You’re beautiful still, my love,
but I am helpless too;
for there are other sorrows in the world than love,
and other pleasures too.
Do not ask of me, my love,
that love I once had for you!
I can't resist adding one more little poem (translated by W. S. Merwin and J. Moussaieff Masson). It shows how all lovers have quarreled--and made up with redoubled passion--since time immemorial. The spat commemorated here took place in Sanskrit fifteen hundred years ago.
IN THEIR QUARREL
In their quarrel she
pretended to be
asleep until he
shaking with passion
started to take off her dress
thief she said laughing and
boldly she bit
his lower lip
If (as I hope) you like my selections, you will be delighted to know that the power of Indian Love Poems is cumulative. Start at page one and read straight through and you will be dizzy with.....love, of course.

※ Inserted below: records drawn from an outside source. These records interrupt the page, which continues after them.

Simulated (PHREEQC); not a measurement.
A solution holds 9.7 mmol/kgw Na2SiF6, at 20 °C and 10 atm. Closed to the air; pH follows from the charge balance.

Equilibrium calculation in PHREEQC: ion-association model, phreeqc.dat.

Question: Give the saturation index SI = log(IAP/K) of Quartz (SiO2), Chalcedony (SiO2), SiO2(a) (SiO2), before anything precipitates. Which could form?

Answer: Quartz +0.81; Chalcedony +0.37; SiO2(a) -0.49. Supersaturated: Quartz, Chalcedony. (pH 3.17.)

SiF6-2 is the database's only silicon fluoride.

I need to warn you of the possibility that I am not bringing total objectivity to this review. The volume does contain one poem translated by me, from Urdu, by Fahmida Riaz, who’s still writing poetry in Pakistan. It’s called “Deep Kiss” and it begins: “Deep myrrh-scented kiss, deep with the tongue, suffused with the musky perfume of the wine of love....”
And to return to the question of what to give your valentine: Indian Love Poems along with the chocolates and roses would be really nice! With a kiss. For starters anyway.